Big Deal Hollywood Party

In the summertime, I turn on the window unit air-conditioners, pull down the roll-up shades in my little Hollywood bungalow and don’t come out again until the heat lets up. In the event I need food or drink, I order it in. After I’ve maxed out my credit cards, I make a cash run up to Trader Joe’s Santa Monica Boulevard ten minutes before closing. A cop friend of mine once warned me against doing this, since that’s the likeliest time for a grocery store to get hit, and I can’t say I blame the robbers since that’s when it’s cool, dark and uncrowded enough to even bother with pulling off a heist. Neither can I see going out to fight off The Regulars—which is what I call normal, wage-earning citizens of Los Angeles who don’t do their errands under the cover of night—over a bag of frozen gnocchi.

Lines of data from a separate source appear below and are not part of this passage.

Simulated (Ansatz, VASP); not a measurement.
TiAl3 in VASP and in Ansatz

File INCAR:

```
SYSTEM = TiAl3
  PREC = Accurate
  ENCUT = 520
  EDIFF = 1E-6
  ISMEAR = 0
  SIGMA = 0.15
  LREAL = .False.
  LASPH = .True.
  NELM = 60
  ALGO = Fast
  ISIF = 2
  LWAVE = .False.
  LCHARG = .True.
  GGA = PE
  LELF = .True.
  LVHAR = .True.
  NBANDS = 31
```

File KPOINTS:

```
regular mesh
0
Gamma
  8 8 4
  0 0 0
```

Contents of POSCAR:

During the daylight hours, all my neighbors will see of me is a flash of crazy lady in her jammies scooping up dog poop. Which is why they were so startled by my presence at the surprise party Ebony threw for Ivory’s birthday on Saturday night. It was quite the to-do, with the communal courtyard decked out in twinkling lights and criss-crossed with crepe paper ribbons like something out of an Italian street fair. There were life-sized cut-outs of Michael and Janet Jackson propped up against the front porch, which I imagine had something to do with a fantasy Ivory once shared about the ultimate party guest, living or half-dead since the late eighties. Ebony even lined the drive with rose petals, confirming my long-held belief that only childless, mentally challenged and homosexual couples manage to keep the romance alive over time.

In the old days, you either went to a straight party or you went to a gay one, but nowadays the kids tend to mix things up with an even spread, spiced with a healthy dollop of undeclareds. While a D.J. spun the requisite techno-Latin dance music, it wouldn’t have been Hollywood if a roving band of professional gospel singers didn’t get up on the porch and sing “You Lift Me Up” in pitch perfect harmony as Ivory’s cake was brought out. He’s some kind of a psychotherapist, which means he’s not technically a Hollywood insider, but rather a bit player in the enormous cast of characters tending to the overall mental health of the movie industry.

Speaking of casting calls, all the neighbors were out, including “Sharon Stone,” who not only cooks, as it turns out—chicken rollatini, bacon-wrapped dates, bruschetta and Swedish meatballs—but also bounces around like a cheerier Sporty Spice while she’s doing it. The Aging Hipster who’s dying to get into her pink velour sweatpants did most of the serving, along with the failed comic who looks like Steven Wright and also wouldn’t mind spending some time down there.  My relationship with my Imaginary Boyfriend across the way became ever more intense in the moonlight and magic as we immersed ourselves in a volley of spirited conversation. Meaning he said, hey and I said hi, and he said have you met my girlfriend, and I said, die, bitch, die—if only to myself. Sometimes I feel he fears the heat between us, which is only natural given its searing intensity.

The police eventually showed up demanding we turn down the music, which is ironic when you live on the block where Hugh Grant was arrested in a car with a hooker and helicopters frequently fly overhead with speakerphones ordering the working girls back onto Sunset Boulevard. Ebony came up with the excuse that this was a fundraiser for the victims of Hurricane Katrina, which I thought was some pretty fancy two-stepping on his part until somebody passed around the donation jar marked “American Red Cross” that is certain to visit every Big Deal Hollywood Party from now until Mardi Gras.

I couldn’t bring myself to leave the compound and get a gift for Ivory, but I did give him a birthday hug, at which point he inquired if I’d be coming out more often now that autumn was in the air. I really thought nobody had noticed what a recluse I am, but like I say, he’s a shrink who looked right into my eyes, a rarity in this town, even among one’s closest friends and neighbors. It occurred to me standing there, sharing a knowing smile, that this guy specializes in Hollywood, the place I spend so many hours alone in the dark hoping against hope I’ll figure out how to worm my way into. “You have to be getting close,” he said with a wink.

“Maybe by Halloween,” I told him. Another thing they won't tell you in film school is no matter how much you'd like to be, you're never as alone in this thing as you think you are.